How to save money?

ajiva

Confused about dryer sheets
Joined
Mar 19, 2008
Messages
2
Hi,
I'm working my way to early retirement (or any sort of retirement). Currently my family and I are saving as much as we can, but it seems like it's never enough! We've cut the basics (using ooma instead of a phone line, dumped cable for an antenna, etc). Other ideas? I'm targeting 100k of savings, but we never seem to even get close to that.
 
If you are not tracking your expenses already, perhaps you should give it a try. It might give you a better idea of where to cut.
 
My best money saving idea was to pay off all our debts asap, and then it's easier to pile up money. We also eat at home more than we used to.
 
Post a budget. The biggest bang for the buck comes by controlling the biggest expenses which are typically housing, transportation, and food.
 
+1 about the budget. That way, when you have one can you surely identify how much to set aside for which category then cut down on those categories and save the rest.
 
Thanks, I'll start with a budget and go from there
 
Thanks, I'll start with a budget and go from there

What we did several years back was started to track real expenses by item food, fuel, water, entertainment etc. Once we idendified where it was going we made changes and set the budget. It was amazaing what we found we could save by saying would I rather have this today or retire early? We did continue to enjoy along the way just cut what we did not really value.

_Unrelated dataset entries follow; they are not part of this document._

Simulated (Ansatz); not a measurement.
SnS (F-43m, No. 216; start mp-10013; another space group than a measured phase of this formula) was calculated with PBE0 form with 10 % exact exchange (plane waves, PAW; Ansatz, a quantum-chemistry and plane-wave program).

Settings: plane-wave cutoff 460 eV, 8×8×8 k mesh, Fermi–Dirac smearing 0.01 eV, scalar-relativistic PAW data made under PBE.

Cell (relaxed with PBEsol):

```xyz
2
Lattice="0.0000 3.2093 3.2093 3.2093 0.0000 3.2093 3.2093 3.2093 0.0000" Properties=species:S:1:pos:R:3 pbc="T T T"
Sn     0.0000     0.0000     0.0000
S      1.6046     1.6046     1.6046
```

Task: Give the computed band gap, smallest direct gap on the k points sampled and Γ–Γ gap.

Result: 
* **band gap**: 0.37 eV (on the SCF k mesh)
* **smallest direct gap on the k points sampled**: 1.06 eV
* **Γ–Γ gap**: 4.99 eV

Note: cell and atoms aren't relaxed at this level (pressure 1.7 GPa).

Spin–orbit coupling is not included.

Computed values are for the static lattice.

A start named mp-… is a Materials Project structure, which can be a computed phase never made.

Good luck with your endevour
 
For a few months, track every ^%$# penney you spend - the big and little stuff.

( I have an Excel spreadsheet for my slightly OCD record of spending)

Anyway, then take a look at where the $$ is going, and where you want it to go!

if you have access to decent funds in your 401-k, taking the savings off the top is a good thing - you won't see it, and won't miss it.

Otherwise, put "Monthly check of $xxx to IRA at Vanguard" on your monthly budget, as well as your taxable savings.

ta,
mew
 
What's missing is not only the budget (which I strongly agree with), but also your income.

It may not be only an expense issue but also your level of income that is keeping you from progressing.

Sometimes, options may also include second (or third) j*bs, working/banking overtime on your current job (if you're paid OT) and simple things such as investing every spare cent (like tax refunds).

I would say for a great many people the answer is the outflow; however in some cases, the inflow should also be looked at.

Good luck to you, in your journey...
 
An easy way to track all spending is to use a credit card for EVERY expenditure (pack of gum, donuts, coffee, etc) except those online bill pays that you do. Never go to the ATM and never spend any cash. That's the blackhole of a budget: cash.
 
What's missing is not only the budget (which I strongly agree with), but also your income.

It may not be only an expense issue but also your level of income that is keeping you from progressing.

Sometimes, options may also include second (or third) j*bs, working/banking overtime on your current job (if you're paid OT) and simple things such as investing every spare cent (like tax refunds).

I would say for a great many people the answer is the outflow; however in some cases, the inflow should also be looked at.

Good luck to you, in your journey...

+1

It definately looks like an income issue to me. Get that extra job for a year or so and save every cent of it.
 
Hi,
I'm working my way to early retirement (or any sort of retirement). Currently my family and I are saving as much as we can, but it seems like it's never enough! We've cut the basics (using ooma instead of a phone line, dumped cable for an antenna, etc). Other ideas? I'm targeting 100k of savings, but we never seem to even get close to that.

Insurance can be a big ticket item. Look at raising deductibles on car & house. Might look at food: buy store brands instead of national ones; also choose real food (ie potatoes) instead of prepared food (tater tots).
Be sure to pay yourself first: have investments/savings auto deducted monthly. When you get that 2% annual raise, increase your savings with half of it.